Beat development

Sink your teeth into your beat and make it your own.

Developing sources takes commitment and a long-term strategy. You have to be deliberate and relentless. Here are four ideas that will provide dividends in better and deeper stories:

1. BEAT MAPS. A beat map is, in essence, a do-call list of non-governmental players on the beat. In Paterson, for example, one might list clerics, business people, academics, etc. The basic idea is to check in regularly with people in the know in various fields, who can tip you on what’s happening - much as cops cover a beat. Former police Chief Lawrence Spagnola stresses how much information his officers obtained from the religious community and the PAL. A beat map is an antidote to city hall-centered or meetings-heavy coverage.

2. HOLE CARDS. These are sources you keep in the hole, as you keep some cards down in stud poker. It’s often useful to have sources in the community whom you talk to off the record, and who trust you not to expose them in your stories. These could be anyone from a former mayor to a tax assessor you develop a relationship with, to a citizen who has lived in town all her life. These are your go-to folks. People who tell you what’s happening behind the scenes. People who explain the ins and outs of an issue, the interests at work. People who tip you on a hot story. People who talk frankly and help you piece out the story. People you talk to regularly, but don’t quote: your aces in the hole.
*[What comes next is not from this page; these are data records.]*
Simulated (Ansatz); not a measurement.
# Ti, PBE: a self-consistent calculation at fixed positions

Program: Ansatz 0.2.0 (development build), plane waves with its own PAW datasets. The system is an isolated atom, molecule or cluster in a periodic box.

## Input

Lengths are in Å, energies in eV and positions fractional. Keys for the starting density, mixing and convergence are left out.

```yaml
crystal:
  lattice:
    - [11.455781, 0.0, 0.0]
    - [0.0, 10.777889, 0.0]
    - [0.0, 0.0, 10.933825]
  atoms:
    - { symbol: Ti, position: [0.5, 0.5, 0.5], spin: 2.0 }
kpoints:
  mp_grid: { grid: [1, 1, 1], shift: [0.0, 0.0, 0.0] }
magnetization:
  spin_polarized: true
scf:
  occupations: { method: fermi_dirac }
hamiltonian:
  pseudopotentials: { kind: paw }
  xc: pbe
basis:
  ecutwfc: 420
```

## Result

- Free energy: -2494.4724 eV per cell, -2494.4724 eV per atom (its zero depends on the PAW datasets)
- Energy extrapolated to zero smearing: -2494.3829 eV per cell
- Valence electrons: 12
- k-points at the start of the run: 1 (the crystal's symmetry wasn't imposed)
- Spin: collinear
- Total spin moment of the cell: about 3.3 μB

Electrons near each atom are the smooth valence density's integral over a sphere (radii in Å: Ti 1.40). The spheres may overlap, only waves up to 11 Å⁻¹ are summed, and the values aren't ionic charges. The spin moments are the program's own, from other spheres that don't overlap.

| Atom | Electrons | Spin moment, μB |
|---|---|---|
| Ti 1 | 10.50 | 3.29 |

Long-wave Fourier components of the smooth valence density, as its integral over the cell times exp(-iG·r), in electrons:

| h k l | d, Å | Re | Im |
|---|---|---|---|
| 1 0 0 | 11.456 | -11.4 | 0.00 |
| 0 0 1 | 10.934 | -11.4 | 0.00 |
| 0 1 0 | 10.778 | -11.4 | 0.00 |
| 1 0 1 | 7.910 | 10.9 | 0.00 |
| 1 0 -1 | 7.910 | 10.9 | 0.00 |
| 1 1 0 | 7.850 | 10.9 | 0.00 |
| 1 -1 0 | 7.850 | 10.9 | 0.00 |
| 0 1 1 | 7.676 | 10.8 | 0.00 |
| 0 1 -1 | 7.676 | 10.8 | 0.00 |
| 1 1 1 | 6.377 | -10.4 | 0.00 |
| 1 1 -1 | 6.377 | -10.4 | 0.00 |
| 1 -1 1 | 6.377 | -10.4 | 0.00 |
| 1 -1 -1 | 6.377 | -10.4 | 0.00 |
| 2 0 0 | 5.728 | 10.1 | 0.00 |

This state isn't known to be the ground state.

3. THIRD PLACES. This idea comes from Pew Center for Civic Journalism. Every community has 1st places (city hall, schools, department of public works) and 2nd places (chamber of commerce, churches, taxpayers association meetings). Third places are public spaces where conversations take place. They can include diners, bars, lunch counters, barber shops, laundromats, libraries, bookstore cafes, beauty salons, parks where people walk their dogs - any place where a reporter can settle in and have a chat with real people. Find the 3rd places on your beat, and you’re in a position to develop new and more diverse sources that will fill out your stories with new voices and help you discern what’s important to the citizens on your beat.

4. LISTENING POSTS. Allied to the idea of 3rd places, listening posts are exercises in developing more diverse sources. The essential of listening posts is listening to public conversations. Don’t whip out your notebook and start asking a lot of closed-ended questions. Use some hours to let the community come to you. Get to know people you wouldn’t otherwise: jobless, hookers, cops, soccer moms, swingers, newspaper readers! Use your ears to pick things up and create new sources. Don’t pretend to be anything other than a reporter, but let people know you are there to learn, not exploit people for quotes.

-Jonathan Maslow, Herald News, Oct. 2004


More Maslow tips for developing sources:

  • Think of every person you meet as a potential source.
  • If you don’t live on your beat, run your errands there.
  • Counterbalance the official sources by befriending the people in low places.
  • Talk to sources off-story
  • Bend over backwards with new sources. Read quotes back to them.
  • Walk your beat to meet people.
  • Always ask: “Who else can I talk to about this?”